The Plan du Jour

Plans must be made every day. They’re compartmented by activity. They’re all based on what’s been done, and the overall goals, objectives, mission, and visions.

This is a product of my military years. Make lists, prioritize, structure and plan, hup – two – threp – four. About the only thing in my life exempt from planning is this blog. The blog is just a lark, a creative outlet, a place to vent and rant, and a channel for improving my knowledge, sparking my thinking, and making connections. Everything else is serious.

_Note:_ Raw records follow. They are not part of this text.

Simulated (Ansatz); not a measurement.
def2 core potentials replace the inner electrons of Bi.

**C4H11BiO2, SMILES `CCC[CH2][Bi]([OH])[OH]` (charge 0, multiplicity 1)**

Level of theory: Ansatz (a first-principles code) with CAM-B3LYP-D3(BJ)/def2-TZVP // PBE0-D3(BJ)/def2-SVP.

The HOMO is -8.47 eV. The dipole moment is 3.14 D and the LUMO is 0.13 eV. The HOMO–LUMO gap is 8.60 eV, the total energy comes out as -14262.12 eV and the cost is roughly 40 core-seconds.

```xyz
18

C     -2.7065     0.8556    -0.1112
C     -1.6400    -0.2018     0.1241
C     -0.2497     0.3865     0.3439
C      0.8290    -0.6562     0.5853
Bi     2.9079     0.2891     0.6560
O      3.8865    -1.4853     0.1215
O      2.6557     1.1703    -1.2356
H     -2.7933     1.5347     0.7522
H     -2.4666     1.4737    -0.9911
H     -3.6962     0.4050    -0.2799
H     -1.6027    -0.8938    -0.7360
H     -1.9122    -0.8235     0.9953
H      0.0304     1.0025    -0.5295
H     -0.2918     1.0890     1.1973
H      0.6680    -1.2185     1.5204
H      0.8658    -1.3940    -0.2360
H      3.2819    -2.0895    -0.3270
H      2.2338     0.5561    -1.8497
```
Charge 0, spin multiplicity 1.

Writing is especially serious, even as it’s fun. A plan is required or an organic writer like me. The most critical part to remember about having a plan is that it’s a tool to help organize and progress. Trying to make the perfect plan is counter-productive, unless you’re murdering someone or robbing someplace. In just about everything else, it’s sufficient to have a sketchy plan.

When I’m writing the story, the story writes the plan. My novels typically begin with a concept or a setting. Ideas volunteer and find roots.

But writing is like vehicular traffic for me; everything causes a reaction. Implications, issues, conflicts, and outcomes arise. Plans are needed. Some of that planning is researching aspects to provide more depth and realism. Other planning is simply developing concepts and character background. Characters often leap into action on a page. I accept that, but to carry the story forward and keep it honest, I need to know that character. So, off I go, into a character snapshot. Some of that ends up in the novel as exposition. It depends upon the material and story. Even if I include it at that point, it can be removed later. It depends upon the arc, relevance, and pacing.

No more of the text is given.